The most obvious solution for the average is the following:

listaverage([],0).

listaverage([H|T],Average) :-
	listsum([H|T],Sum),
	listlength([H|T],Length),
	Average is Sum/Length.

In the above solution we traverse the list twice. We can also compute the average by traversing the list only once (which is more efficient):

listavg(List,Avg):-
	listsumlength(List,Length,Sum),
	Avg is Sum / Length.

listsumlength([],0,0).
listsumlength([A|Rest],Length,Sum):-
	listsumlength(Rest,Length1,Sum1),
	Length is Length1 + 1 ,
	Sum is Sum1 + A.

printlist([]):-nl.
printlist([H|T]):-
        write(H),
	printlist(T).

countdisk([],0).
countdisk([w|R],C):-countdisk(R,T), C is T + 1 .
countdisk([b|R],C):-countdisk(R,T), C is T + 1 .
countdisk([n|R],C):-countdisk(R,C).

The first 4 queries are easy.

?- countdisk([w,b,n,n],Count).
Count = 2
Yes 

?- countdisk([w,b,n,n],4).
No

?- countdisk([w,b,n,n],2).
Yes 

?- countdisk([n,n,n,n,n,n,n,n,n,n],Count).
Count = 0
Yes

The fifth query might seem a bit strange.

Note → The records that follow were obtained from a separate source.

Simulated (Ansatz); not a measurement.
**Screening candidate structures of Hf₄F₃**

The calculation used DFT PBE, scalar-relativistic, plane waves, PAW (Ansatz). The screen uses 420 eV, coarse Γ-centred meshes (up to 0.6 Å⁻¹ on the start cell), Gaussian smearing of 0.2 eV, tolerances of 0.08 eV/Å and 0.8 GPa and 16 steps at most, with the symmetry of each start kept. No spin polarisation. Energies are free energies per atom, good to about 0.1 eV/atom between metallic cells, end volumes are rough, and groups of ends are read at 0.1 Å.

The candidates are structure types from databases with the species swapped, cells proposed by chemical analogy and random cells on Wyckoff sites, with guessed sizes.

?- countdisk([w,n,b|Tail],Count).

Tail = []
Count = 2 ;

Tail = [w]
Count = 3 ;

Tail = [w, w]
Count = 4 ;

Tail = [w, w, w]
Count = 5 ;

We get an infinite number of results. This is because the tail is a variable and for each instantiation of that variable there is an answer.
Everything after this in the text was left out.